How Does Linear Regression Work? – The Data Story Guide

Current-day data analysis software has brought regression analysis to many people who may not have been formally trained in regressions. They might attempt to run Regression without knowing how it works, and get confused and surprised when they get unexpected results or error messages. The success of a linear regression is based on how it is setup, and models simply won't work under certain conditions. In this article, you will learn the basics of:

How linear regression fits the data
What kind of variables are required to run a linear regression
Conditions (assumptions) need to be met to run a linear regression
How to interpret linear regression results

How linear regression fits the data

Linear regression is setup to model a numeric Outcome variable by a number of Predictor variables. It looks at each observation (i.e. a row of your data), and measures the similarities and differences between the Predictors to see how that affects that particular Outcome. In order to do this, it tries to isolate the changes in each Predictor vs the Outcome while the "other" Predictors are held to a constant value. For example, if you're trying to predict a person's weight using height and age, the regression would try to figure out how much weight changes between observations where height is 6ft and age varies. By holding the height value constant, it is more likely to learn how just the age of a person affects their weight. Repeat this many times for many different heights and you can start to estimate the general change on weight due to age (the regression coefficient).

How do regressions do this? There are a few things to keep top-of-mind about your Predictors to ensure your regression is able to isolate the changes in one Predictor vs the others vs the Outcome (more theoretical assumptions about the data are discussed below in detail):

Each observation needs to have a value for each Predictor so the regression can accurately measure what's different and what's the same between the Predictors for an Outcome. Please see Imputing Missing Data for considerations around estimating missing data.
There needs to be a lot more observations than Predictors so the regression has multiple examples of how each Predictor interacts with the Outcome variable (given the other Predictors). A good rule of thumb is 10 times as many cases/observations as Predictors.
Each Predictor must have more than one value because if the value never changes, the regression doesn't have any examples to measure how it will affect the outcome if it does change. The more variance a Predictor has, the more examples the regression has of "changes" in the Predictor vs "changes" in the Outcome. For this same reason, the Outcome variable must have more than 1 value as well.
The Predictors can't directly determine each other (known as multicollinearity). For example, in the model above, you can't have both height in feet and height in meters as Predictors because they will change exactly with each other and the regression can't isolate which one is actually changing the Outcome.

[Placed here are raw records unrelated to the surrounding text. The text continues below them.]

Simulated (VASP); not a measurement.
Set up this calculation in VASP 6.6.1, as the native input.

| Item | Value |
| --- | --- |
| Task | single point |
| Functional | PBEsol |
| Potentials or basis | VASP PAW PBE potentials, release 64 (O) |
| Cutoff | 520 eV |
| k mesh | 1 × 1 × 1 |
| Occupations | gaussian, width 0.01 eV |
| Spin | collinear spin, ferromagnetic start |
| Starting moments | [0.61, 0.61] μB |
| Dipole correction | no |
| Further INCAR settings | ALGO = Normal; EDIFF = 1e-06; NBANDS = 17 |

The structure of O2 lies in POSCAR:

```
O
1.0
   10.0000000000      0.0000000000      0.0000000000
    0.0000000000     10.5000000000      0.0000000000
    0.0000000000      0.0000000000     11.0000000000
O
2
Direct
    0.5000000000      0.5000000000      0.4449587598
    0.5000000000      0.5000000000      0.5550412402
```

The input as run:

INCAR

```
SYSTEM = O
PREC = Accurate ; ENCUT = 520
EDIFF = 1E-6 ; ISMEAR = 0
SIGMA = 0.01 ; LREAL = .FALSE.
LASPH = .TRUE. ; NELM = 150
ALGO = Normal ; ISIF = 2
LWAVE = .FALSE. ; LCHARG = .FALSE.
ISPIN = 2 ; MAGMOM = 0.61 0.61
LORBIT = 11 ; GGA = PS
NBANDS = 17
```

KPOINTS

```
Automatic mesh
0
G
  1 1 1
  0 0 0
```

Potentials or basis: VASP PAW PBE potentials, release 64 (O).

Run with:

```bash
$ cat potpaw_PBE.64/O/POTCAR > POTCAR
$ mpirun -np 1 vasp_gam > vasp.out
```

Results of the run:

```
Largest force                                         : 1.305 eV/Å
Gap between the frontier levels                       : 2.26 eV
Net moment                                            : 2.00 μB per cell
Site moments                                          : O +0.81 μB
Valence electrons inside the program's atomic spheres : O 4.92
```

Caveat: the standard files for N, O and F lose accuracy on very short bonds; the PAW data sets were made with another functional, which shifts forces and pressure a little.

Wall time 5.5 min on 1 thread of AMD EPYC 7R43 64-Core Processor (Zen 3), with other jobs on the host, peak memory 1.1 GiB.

What kind of variables are required to run a linear regression

Linear Regression is used to predict a single numeric dependent by one or more numeric independent variable. Linear regression involving a single independent (scale) variable is the simplest case and is
called simple linear regression. In other words, one numeric variable, say X, is used to predict
another scale variable, say Y.

A regression involving more than one independent variable is called multiple regression and is
a direct extension of simple linear regression. When running a multiple regression one will again
be concerned with how well the equation fits the data, whether a linear model is the best fit to
the data, whether any of the variables are significant predictors, and estimating the coefficients
for the best-fitting prediction equation. In addition, one is interested in the relative importance of
the independent variables in predicting the dependent measure.

Conditions (assumptions) need to be met to run a linear regression

To correctly use multiple regression and apply statistical tests, the following conditions must be met:

A continuous dependent variable. Likert scale variables may be used as dependent variables as long they have 5 or more values.
One or more continuous predictors or dummy (dichotomous) predictors. You can also use Categorical variables as predictors; the procedure will automatically transform the values into dichotomous variables so you can use them in regression.
Predictor variables must be linearly related to the outcome variable.
Predictor variables are normally distributed, and any missing data is at random.
Homogeneity of variance -- residuals are assumed to be independent of the predicted values, implying that the variation of the residuals around the line is homogeneous. The violation of this assumption is known as heteroskedasticity.
No auto-correlation -- residuals are independent of each other. That is, a value within a variable doesn't influence the error of another value. Stock price variables tend to be auto-correlated.
In Multiple Regression, absence of multi-collinearity-no exact or nearly exact linear relation between predictor variables. If there is multicollinearity, the standard errors of the coefficients inflate and estimation of the coefficients becomes unstable because you cannot tell clearly from which variable the effect originates. Because of the large standard errors, the coefficients will most likely not be significant.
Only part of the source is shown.